Illinois Sen. Dick Durbin reacts to Biden's Supreme Court nomination
WASHINGTON, D.C. - President Joe Biden has nominated Judge Ketanji Brown Jackson to replace Justice Stephen Breyer on the U.S. Supreme Court, fulfilling a campaign promise to nominate an African American woman to the high court.
In presenting his nominee, Biden said "for too long...our courts haven't looked like America."
Jackson has already been confirmed two times by the Senate for other judgeships, as recently as last year when she was confirmed to a federal appeals court in Washington, D.C.
Jackson is 51-years-old, a Florida native, and a graduate of Harvard Law School. Twenty-two years ago, she clerked for Breyer — the justice she's now set to replace.
DOWNLOAD THE FOX 32 CHICAGO APP FOR BREAKING NEWS ALERTS
"She's an extraordinary person in terms of her life, her story, and her professional qualifications to serve on the court," said Illinois Sen. Dick Durbin, who chairs the Senate Judiciary Committee. "She has published over 500 opinions as a judge, so her record is well-known and well-established."
That record is described as "liberal-leaning" and not everyone's thrilled with Biden's pick. South Carolina Republican Senator Lindsey Graham voiced his displeasure via Twitter, writing in part. "...the radical left has won President Biden over yet again."
But others describe Jackson as a consensus builder.

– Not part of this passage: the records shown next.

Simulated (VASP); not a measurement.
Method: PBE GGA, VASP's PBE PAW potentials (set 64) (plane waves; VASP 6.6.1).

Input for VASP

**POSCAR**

"She will be able to reach over and talk to people who are conservative — more conservative than she might be — as well as people who are liberal, more liberal than she might be, and bring the sides together," said CK Hoffler, Rainbow-Push Chairman and Former President of the National Bar Association. "There are untold millions of Black and brown girls and other girls, quite frankly, that when they see her on the US Supreme Court will have such a favorable reaction."
As for Judge Jackson's upcoming confirmation hearings, Durbin said the first hearing will likely happen in a matter of weeks. Hoffler said in this political environment — and with the Senate evenly divided — her confirmation is by no means a guarantee.